Session: 03-08-01: Micromechanics and Multiscale Modeling

Paper Number: 134323

134323 - Failure Prediction in Functionalized Cnt-Polymer Composite Materials Using Molecular Dynamics 

Deep space exploration missions require high-performance structural materials that are both lightweight and ultra-strong. CNT-based Polymer matrix composite (PMC) materials show exceptional specific strength and stiffness and can be tailored to meet the specific requirements of aerospace structural materials. PMCs show excellent material properties along the direction of CNTs or CNT structure materials such as CNT yarns, CNT socks, or CNT forests. However, the load transfer capability of these materials between reinforcement and matrix materials generally drives the interfacial strength. Functionalization of CNT surfaces with chemical groups has proven to improve the interfacial strengths of the PMCs. However, it is imperative to investigate the effects of the degree of functionalization on the structural integrity of the CNT materials. Moreover, crosslinks between the matrix polymer materials and functional groups provide additional media for load transfer. Molecular Dynamics (MD) is a computational tool that allows us to investigate the strength of materials at interfaces and quantify the effects of functional groups on the interfacial properties.

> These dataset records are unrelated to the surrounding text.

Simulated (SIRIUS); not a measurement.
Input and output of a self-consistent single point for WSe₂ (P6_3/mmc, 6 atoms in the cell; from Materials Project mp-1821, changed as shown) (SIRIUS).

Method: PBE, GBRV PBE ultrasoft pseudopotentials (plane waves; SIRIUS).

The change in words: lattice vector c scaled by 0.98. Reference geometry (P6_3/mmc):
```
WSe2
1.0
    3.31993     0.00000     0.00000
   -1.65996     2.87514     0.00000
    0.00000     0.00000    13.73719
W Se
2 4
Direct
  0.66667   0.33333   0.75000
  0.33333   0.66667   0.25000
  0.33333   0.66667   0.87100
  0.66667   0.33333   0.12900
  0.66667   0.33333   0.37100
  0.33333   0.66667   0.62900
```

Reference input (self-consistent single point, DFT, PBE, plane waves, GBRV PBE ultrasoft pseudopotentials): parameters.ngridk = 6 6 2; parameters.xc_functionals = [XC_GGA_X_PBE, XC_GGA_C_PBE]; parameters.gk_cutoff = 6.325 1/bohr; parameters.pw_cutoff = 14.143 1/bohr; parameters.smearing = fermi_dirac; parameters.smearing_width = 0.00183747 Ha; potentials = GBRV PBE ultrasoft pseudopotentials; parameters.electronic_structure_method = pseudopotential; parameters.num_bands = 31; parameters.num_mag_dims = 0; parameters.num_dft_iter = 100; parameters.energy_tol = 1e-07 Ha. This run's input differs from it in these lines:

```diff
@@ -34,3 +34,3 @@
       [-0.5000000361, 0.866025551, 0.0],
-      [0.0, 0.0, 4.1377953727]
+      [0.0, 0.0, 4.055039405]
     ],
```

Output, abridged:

In this work, the aerospace-grade polymer bismaleimide (BMI)-CNT PMC model is developed using MD. CNT surface is functionalized with varying degrees of functionalization with the epoxide functional group and crosslinks are modeled between BMI and CNT at the sites of functionalization. Mechanical Testing is simulated to predict the maximum force the material withstands before the failure of covalent bonds between matrix and polymer. Primary results indicate that the CNT strength and integrity are compromised as we increase the degree of functionalization beyond optimum. The optimum number of crosslinks and the degree of functionalization of the CNT surface are predicted to maximize the load transfer capability.

Presenting Author: Swapnil Bamane Michigan Technological University

Presenting Author Biography: Swapnil started working as a Ph.D. student for CMMR LAB at Michigan Tech in the Fall of 2018 under the guidance of Dr. Gregory Odegard. He holds a B.E. degree in Mechanical Engineering from the University of Pune, India. He completed an MS degree in Mechanical Engineering (Design and Manufacturing) and an MS degree in Materials Science and Engineering at Michigan Technological University. His research is primarily based on molecular dynamics (MD) modeling of high-performance polymer resins for aerospace applications. As a PhD student, he was a part of NASA STRI: USCOMP and Process Modeling projects. During his Ph.D., he interned at Idaho National Laboratory for 8 months and performed research on MD modeling of rare earth elements for efficient separation. Currently, he is continuing his research on polymer-based composites at CMMR Laboratory as a post-doctoral researcher.